Perfume
Andrew Birkin, Bernd Eichinger, Tom Tykwer, and Patrick Süskind, 2006

Premise
Like most babies smell like butter
His smell smelled like no other
He was born scentless and senseless
He was born a scentless apprentice

Premise in non-lyrical form
Jean-Baptiste Grenouille, a physically, intellectually and emotionally stunted orphan in 18th-century France, has the finest sense of smell in human history. Obsessed with the desire to capture as a perfume the most glorious scent in the world, he works his way from a Paris tannery up to the center of the perfume industry, the town of Grasse. There he learns how to capture the essence of the flowers in the surrounding fields. Unfortunately the most glorious scent on earth does not come from any flower but from certain redheaded maidens.

Evaluation
Here is a movie based on a book I have read many times. I picked it up back in '93 after reading that it was Kurt Cobain's favorite book. It's easy to see why it was. The main character is rejected by everyone he encounters from a very early age, and in turn flees for a time as far away from the scent of human as he can get, but eventually uses his miraculous, often painful sensitivity to create a masterpiece that brings him immediate adulation — yet once he's done so and fulfilled his dream, he finds it deeply unsatisfying and gives up on life. Sound like anyone you know?

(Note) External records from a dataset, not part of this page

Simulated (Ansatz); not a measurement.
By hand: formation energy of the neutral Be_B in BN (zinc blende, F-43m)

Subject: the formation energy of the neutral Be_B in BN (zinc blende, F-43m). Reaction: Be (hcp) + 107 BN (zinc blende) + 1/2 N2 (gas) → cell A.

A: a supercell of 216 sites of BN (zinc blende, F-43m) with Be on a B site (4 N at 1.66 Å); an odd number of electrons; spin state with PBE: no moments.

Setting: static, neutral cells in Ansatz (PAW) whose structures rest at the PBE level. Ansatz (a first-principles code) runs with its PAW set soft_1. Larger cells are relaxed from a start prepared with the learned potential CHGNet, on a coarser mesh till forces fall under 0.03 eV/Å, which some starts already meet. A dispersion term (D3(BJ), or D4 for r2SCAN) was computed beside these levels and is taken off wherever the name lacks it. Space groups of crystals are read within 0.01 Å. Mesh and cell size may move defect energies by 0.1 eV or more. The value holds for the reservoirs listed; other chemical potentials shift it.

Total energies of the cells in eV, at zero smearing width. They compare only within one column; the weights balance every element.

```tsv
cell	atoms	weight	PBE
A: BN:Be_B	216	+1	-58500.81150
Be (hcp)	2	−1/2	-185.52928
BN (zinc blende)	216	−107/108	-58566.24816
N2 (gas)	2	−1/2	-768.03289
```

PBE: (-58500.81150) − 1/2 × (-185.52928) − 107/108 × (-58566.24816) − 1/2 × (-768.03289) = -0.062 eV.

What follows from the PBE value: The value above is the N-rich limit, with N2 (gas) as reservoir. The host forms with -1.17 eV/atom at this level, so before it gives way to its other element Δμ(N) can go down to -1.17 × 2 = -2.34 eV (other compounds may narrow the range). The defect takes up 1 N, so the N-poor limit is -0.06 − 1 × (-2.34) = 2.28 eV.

Some reviewers have argued that the book was unfilmable, but it's really no more unfilmable than it was unwriteable. Yes, a medium that relies on images and sounds cannot really convey smell. But neither can prose. We don't have a vocabulary for scent. All a writer can do is name an object and hope the reader knows what it smells like. A movie can at least use other sense data as an analogue for scent. For the most glorious scent on earth we get an eerie soprano voice on the soundtrack when it's nearby and visually beautiful girls as the source. Also many shots of nostrils. As for the rest, the movie is extremely faithful to the book, essentially filming it page by page, with the dialogue and voiceover narration reciting much of the English translation word for word to make up for the loss of interiority inherent when the audience is couched in a camera looking at Grenouille instead of inside his mind. It seems that most every flourish, right down to everything going bright when the last girl's body is discovered, is taken directly from the book. So I can't say that this movie evoked much of a reaction from me. It felt like yet another reread. Different schools of thought may take that as criticism or as high praise.